The latest national pump price is 15 cents below a year ago, based on the Energy Information Administration's weekly survey of more than 800 service stations. The steep drop in prices reflects a falloff in demand from a slowing economy, plenty of gasoline supplies and cheaper crude oil costs.
The national average price for cleaner-burning reformulated gasoline, sold at about one-third of the stations in cities and smoggier areas, was down 4.9 cents to $1.44 a gallon.
The West Coast, which had the most expensive gasoline in the nation, saw prices fall 3.7 cents a gallon to $1.57. Motorists in the lower Atlantic states continued to have the cheapest fuel. Prices in that region were down 5.6 cents to $1.25 a gallon.
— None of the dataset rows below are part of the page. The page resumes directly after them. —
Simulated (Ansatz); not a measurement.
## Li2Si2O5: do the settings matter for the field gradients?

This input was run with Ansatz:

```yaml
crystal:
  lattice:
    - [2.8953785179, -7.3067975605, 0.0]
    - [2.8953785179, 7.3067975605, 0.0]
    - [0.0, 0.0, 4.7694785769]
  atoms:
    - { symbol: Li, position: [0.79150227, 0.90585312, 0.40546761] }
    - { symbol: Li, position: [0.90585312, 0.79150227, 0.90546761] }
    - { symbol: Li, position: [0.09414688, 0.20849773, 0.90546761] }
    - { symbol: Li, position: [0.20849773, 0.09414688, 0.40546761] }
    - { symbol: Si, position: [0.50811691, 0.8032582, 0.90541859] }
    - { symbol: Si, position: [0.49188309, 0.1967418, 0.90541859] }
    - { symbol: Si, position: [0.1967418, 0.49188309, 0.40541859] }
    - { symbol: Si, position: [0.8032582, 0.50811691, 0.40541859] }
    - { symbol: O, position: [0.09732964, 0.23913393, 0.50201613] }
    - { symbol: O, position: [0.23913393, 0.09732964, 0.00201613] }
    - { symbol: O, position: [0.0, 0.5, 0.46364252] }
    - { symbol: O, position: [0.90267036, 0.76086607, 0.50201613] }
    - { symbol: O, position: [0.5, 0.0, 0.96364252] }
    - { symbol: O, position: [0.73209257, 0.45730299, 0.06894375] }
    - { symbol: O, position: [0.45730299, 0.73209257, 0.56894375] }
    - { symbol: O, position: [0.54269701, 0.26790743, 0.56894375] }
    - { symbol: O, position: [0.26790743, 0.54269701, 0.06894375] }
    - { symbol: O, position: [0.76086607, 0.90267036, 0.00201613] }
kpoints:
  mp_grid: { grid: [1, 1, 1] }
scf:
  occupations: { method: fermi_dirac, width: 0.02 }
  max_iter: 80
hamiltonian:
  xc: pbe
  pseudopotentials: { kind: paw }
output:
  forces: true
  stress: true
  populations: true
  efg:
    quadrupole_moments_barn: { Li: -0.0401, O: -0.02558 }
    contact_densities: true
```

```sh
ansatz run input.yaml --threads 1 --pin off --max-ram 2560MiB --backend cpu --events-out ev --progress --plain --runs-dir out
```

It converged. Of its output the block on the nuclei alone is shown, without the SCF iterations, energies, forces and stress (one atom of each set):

San Francisco maintained its top spot among major cities in fuel costs, although gasoline prices fell 3 cents to $1.77 a gallon. Houston again saw the best bargains, with gasoline at $1.27 a gallon, down 5.6 cents. The report also showed gasoline prices in New York City down 3.6 cents to $1.42; down 13 cents in Chicago to $1.51; and down 6.1 cents in Los Angeles to $1.46.
Meanwhile, the nationwide price for diesel fuel fell 1.9 cents to $1.37 a gallon, also down for the third week in a row and 24 cents lower from a year earlier. Truckers in the Rocky Mountain states paid the most for diesel fuel at $1.47 a gallon, which marked a drop of 3 cents. The lower Atlantic states had the cheapest diesel at $1.281 a gallon, down 2.7 cents.